When companies crowdsource their way through the innovation process, they minimize the risk of avoidable errors and gain access to a goldmine of invaluable knowledge. This knowledge can be transformed into new business opportunities. Nevertheless, NNIT's Expectation Barometer shows that almost 60% of respondents do not involve the customer in the innovation process.
"Be sure you are building the right It before you build It right." These are the words of Alberto Savoia, former Engineering Director at Google and the man behind the Pretotyping theory. And when Savioa speaks, you need to listen. For a number of years, he looked into why 80 percent of all Google product launches had ended up in failure and had to be shut down. How could the same team that invented the Google Maps phenomenon completely fail with Google Waves? The answer is simple: Instead of developing products using database knowledge of the target group, employees developed new products based on their own gut feelings and needs.

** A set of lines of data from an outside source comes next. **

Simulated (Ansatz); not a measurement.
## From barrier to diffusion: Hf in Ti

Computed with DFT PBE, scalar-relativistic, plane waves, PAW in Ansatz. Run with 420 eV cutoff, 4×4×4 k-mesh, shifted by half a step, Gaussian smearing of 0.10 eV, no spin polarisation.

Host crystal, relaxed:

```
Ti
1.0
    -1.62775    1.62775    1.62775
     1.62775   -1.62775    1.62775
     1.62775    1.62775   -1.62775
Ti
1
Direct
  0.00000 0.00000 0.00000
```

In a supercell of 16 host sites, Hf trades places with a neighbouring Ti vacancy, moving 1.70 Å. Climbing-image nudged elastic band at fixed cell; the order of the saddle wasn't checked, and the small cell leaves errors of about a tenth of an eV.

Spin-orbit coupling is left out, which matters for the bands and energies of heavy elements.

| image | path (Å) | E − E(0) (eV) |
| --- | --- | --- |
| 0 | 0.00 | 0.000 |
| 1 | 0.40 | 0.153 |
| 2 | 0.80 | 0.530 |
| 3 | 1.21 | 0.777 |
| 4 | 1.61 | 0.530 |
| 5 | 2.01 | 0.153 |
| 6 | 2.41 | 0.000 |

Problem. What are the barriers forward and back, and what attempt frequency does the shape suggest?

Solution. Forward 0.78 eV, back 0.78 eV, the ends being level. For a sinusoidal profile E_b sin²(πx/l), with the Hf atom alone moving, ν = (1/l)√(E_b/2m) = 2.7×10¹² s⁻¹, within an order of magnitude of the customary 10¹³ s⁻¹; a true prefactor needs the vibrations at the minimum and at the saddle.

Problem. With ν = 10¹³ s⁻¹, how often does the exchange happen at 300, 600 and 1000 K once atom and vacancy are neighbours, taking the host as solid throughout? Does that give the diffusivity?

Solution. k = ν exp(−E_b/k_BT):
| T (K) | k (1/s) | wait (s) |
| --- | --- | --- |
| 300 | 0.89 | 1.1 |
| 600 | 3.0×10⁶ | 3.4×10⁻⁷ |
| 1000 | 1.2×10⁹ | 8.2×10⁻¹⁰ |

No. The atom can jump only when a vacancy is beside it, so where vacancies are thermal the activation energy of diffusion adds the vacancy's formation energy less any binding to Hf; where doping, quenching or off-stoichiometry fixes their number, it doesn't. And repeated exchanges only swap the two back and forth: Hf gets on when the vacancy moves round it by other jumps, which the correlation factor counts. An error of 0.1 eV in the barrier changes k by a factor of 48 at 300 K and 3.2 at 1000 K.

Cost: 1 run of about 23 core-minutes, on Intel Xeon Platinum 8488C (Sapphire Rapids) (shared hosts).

Many miss out on target group insights
It might sound a little too easy and straightforward, but the numbers in the NNIT's Expectation Barometer speak for themselves. Nearly 60% of the more than 100 participating CIOs said that they do not involve customers in their innovation, and according to Brian Troelsen, Business Development Director at NNIT, this can lead to some big challenges:
– Businesses miss out on invaluable insights about their target group. This means that they have little or no knowledge of the real needs in the market or how to meet them. As you can see with the Google case, a lack of customer involvement greatly increases the risk of failure, he explains.
Not everyone is part of the innovation showdown
A lack of customer involvement in innovation often results from factors such as ingrained procedures, working culture and, not least the "we usually" mindset.
– Right now there is a showdown with an era and its very classic approach to innovation. But for established companies, involving customers in innovation can be a major upheaval and it is often tempting to ignore. This may mean that they are overtaken by (new) competitors who have cracked the code of digital innovation – and in the worst case, the established company will be the one that goes down, says Brian Troelsen.
Know your Innovation Theories
Refers to the classic brainstorm process from the design world, where a giant bundle of ideas finally becomes a single idea for designers to focus on.
Design thinking is the same brainstorm, but with the difference that it involves both customers and stakeholders throughout the whole innovation process. As a result, it is not only the company's - but also the customer's input that decides which ideas "survive", and how they end up in practice.
It gives the company unique insights and the ability to customize products to their target group during the process instead of during the launch; when it may well be too late.
Defined as the basic understanding that "data beats opinion". The company must have computerized knowledge of the target group in order to develop a successful product.
Pretotyping lets go of the traditional "waterfall model", where product development is planned in all details from the beginning with silo-divided teams and processes - such as one phase of requirement specification, one phase of programming, one hardware phase development, one phase for testing and so on. The waterfall model often means very long development cycles with the risk that the final product is obsolete or out of tune with the needs of its target group.
With a pretotyping approach, you develop and test at the same time in so-called sprints. In order to gather data - the target group's actual needs – you send a minimum viable product (MVP) onto the street, and improve it based on user input. A product with this approach is often in beta for a long time.
The pretotype concept came about when the former engineering director at Google, Alberto Savori, concluded that 80% of all Google product launches failed because developers innovated on the basis of their own gut feelings rather than concrete database knowledge of their customers.
Failing fast In a time where companies are eagerly trying to disrupt themselves and their markets before others do, there is also a need to rethink how they launch their products; they should dare to send unfinished products out onto the street. Instead of a single final launch, companies should continuously be launching improved versions of their products.
– We are talking about failing fast. It's about getting quickly onto the market and identifying and correcting mistakes before they become a costly affair, and before the product becomes outdated. With a database of knowledge of the target group and its needs, the risk is minimal and it can actually pay off to go live before the company considers its product completed. As a matter of fact, we should really accept that a product will never be completed, explains Brian Troelsen.
An example of success that involves customers in innovation and has gone to the market without being completed is the app Vivino. The creators launched the app with a very limited database of wines. They took the view that users would upload their own contributions to shape the essence of Vivino. Today, more than 250,000 new labels come into the app's inbox every day! Vivino's first versions were absolutely a minimum viable product. The evaluation and classification of wines was done manually until a real database was built.
– Vivino is in a constant state of disrupting itself. They use classical pretotyping, listen to users, and transform this input into new features in the app. They are a textbook example of a start-up that has taken specialist knowledge on board, in this case, wine connoisseurs, to develop their business, Brian Troelsen says and continues:
– To go from traditional innovation to customer involvement is not something businesses should do half-heartedly. There needs to be a change across the whole organization - from management to the engine room, and it can be a really good investment to use external experts or experienced professionals to guide the company safely towards new innovative heights.